Capsizing of Seacor Power occurred as legs were descending: NTSB

The US National Transportation Safety Board (NTSB) has published a preliminary report as part of its ongoing investigation into the capsizing of the liftboat Seacor Power last month near Port Fourchon, Louisiana, USA.

There were 19 people on board when the Seacor Power overturned during extreme weather conditions in the Gulf of Mexico. Six people were rescued by the US Coast Guard and Good Samaritan vessels, while six people died in the accident and seven remained missing.

 Seacor Power had left Port Fourchon at about 13:30 on April 13th, heading for the oil and gas lease area Main Pass Block 138 in the Gulf of Mexico. A weather report emailed to the vessel at 07:02 that day predicted afternoon winds at 9 to 12 knots from the southeast with one-metre seas.

NTSB investigators learned that at about 15:30 when the Seacor Power was transiting the open waters of the Gulf, a squall passed over the liftboat. Visibility was dropping and winds were increasing significantly, so the crew decided to lower the Seacor Power’s legs to the seafloor to hold the vessel in position until the storm passed.

The crewmember at the helm attempted to turn the Seacor Power into the wind as the legs began to descend. Before the turn was completed, the liftboat heeled to starboard and capsized.

NTSB investigators found that several people were able to escape onto the exposed, port side of the Seacor Power deckhouse. High winds and seas that had built to three metres prevented rescuers from reaching those who remained on the liftboat. Some were washed into the water; six were eventually rescued, with one survivor suffering a serious injury.

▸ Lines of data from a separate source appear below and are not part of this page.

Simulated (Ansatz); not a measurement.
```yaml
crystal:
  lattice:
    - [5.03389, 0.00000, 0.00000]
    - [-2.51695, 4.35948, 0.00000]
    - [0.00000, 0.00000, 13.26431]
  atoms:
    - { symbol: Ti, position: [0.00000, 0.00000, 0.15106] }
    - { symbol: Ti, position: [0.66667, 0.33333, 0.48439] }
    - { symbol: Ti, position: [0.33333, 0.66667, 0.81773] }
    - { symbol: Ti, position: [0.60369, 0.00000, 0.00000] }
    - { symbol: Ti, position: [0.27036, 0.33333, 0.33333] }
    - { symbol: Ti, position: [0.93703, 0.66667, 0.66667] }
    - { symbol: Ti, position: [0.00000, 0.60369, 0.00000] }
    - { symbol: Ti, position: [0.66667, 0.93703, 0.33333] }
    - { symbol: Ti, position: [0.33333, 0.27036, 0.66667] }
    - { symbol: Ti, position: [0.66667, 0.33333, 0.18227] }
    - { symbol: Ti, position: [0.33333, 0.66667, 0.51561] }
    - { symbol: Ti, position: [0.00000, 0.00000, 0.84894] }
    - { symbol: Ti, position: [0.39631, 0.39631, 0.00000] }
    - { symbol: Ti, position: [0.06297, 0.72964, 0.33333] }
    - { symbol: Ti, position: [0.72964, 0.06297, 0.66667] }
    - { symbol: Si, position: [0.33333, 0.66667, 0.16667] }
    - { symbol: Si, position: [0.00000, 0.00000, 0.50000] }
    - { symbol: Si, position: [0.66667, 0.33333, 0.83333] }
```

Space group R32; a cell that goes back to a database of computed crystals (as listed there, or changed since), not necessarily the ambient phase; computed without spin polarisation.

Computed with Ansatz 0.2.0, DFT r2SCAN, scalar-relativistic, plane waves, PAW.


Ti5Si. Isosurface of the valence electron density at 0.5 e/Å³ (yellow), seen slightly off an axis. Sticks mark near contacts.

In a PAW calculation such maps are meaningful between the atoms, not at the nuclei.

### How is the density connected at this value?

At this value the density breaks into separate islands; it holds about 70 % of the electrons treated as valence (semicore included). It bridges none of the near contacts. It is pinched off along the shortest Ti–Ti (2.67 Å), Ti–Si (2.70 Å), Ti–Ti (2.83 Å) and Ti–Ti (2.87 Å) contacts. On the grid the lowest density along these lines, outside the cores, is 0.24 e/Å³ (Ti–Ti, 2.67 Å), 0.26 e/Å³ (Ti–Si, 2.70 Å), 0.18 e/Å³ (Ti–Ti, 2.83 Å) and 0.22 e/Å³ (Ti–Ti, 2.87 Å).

NTSB investigators have interviewed survivors, other personnel who previously crewed the Seacor Power, representatives for the owner and charterer, vessel inspectors and surveyors, and search and rescue responders. When the Seacor Power is salvaged NTSB investigators intend to return to inspect the vessel and collect further evidence.

Meanwhile, the US Coast Guard said on Wednesday that salvage crews had removed all diesel fuel from the tanks of the Seacor Power.  About 20,363 gallons of diesel fuel were removed using the hot tapping method.

Some 4,500 gallons of hydraulic fluid still on board will need to be removed after the vessel is raised, because the tanks are currently inaccessible.

The salvors will now look to remove debris and refloat the vessel. The USCG did not anticipate the vessel being raised before June.

A USCG safety zone covering a one nautical mile radius around the incident site, plus a Federal Aviation Administration temporary flight restriction covering a 5nm radius around the site, and a 2,000ft minimum altitude around the site, will be in force until June 15th.